Scotland’s longest running coastal habitat restoration project
Green Shores at the University of St Andrews is Scotland’s longest-running coastal habitat restoration project, with 25 years of saltmarsh restoration and research. Saltmarshes protect valuable land from coastal erosion and flooding, provide rare salt-adapted habitats, and serve as one of the best habitats in the UK for carbon storage in our rapidly changing climate.

The Green Shores team propagates plants, conducts research and monitoring, and installs storm fencing to protect newly planted marshes during their early stages. They have also formed a strong partnership with Dornoch Academy in the Highlands, where they established a second coastal plant hub. This hub offers local pupils opportunities to assist in growing transplants for the restoration effort.
The success of this initiative has garnered significant recognition, including an award for the renowned Royal Dornoch Golf Club, named Scotland’s Best Course by the Scottish Tourism Awards. The club won the Golf Environment Organisation’s Sustainable Project of the Year award for its work in tackling coastal erosion.

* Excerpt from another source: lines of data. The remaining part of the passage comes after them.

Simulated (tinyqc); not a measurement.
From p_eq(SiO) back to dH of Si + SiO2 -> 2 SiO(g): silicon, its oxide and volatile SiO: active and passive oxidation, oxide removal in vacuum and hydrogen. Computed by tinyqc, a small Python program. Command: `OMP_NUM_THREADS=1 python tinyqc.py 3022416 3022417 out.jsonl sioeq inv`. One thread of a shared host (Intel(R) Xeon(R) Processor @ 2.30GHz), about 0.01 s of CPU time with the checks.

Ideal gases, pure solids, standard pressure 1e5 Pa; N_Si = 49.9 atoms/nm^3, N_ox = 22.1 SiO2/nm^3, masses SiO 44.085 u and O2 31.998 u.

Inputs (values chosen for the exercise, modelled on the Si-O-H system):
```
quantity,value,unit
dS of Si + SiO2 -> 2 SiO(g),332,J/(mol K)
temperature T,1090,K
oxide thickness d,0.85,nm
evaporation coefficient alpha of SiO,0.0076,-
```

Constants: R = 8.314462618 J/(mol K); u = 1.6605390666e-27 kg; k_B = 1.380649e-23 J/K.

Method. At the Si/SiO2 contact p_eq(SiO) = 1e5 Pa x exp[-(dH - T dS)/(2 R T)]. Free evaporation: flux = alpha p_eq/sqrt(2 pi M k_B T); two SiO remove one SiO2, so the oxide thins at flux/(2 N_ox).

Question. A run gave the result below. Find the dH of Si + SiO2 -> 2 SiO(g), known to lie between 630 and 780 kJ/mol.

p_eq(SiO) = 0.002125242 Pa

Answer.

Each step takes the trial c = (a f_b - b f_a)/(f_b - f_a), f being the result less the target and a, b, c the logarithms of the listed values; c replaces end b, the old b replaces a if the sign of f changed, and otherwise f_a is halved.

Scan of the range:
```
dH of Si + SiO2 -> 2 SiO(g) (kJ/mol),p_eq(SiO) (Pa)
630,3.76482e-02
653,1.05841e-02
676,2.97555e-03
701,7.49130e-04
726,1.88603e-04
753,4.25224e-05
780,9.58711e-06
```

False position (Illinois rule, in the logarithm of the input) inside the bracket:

Green Shores’ efforts were featured as a NatureScot case study, and the team spent an engaging day working with a professional film crew to collect sediment samples from local sites. The full video is available here: https://www.youtube.com/watch?v=9UK2KZNveEI).
The project’s success depends on the support of volunteers, who have dedicated over 280 hours in the past year to plant sites on the Eden and Tay Estuaries, the Dornoch Firth, collect sediment samples, and propagate hundreds of transplants at the hubs.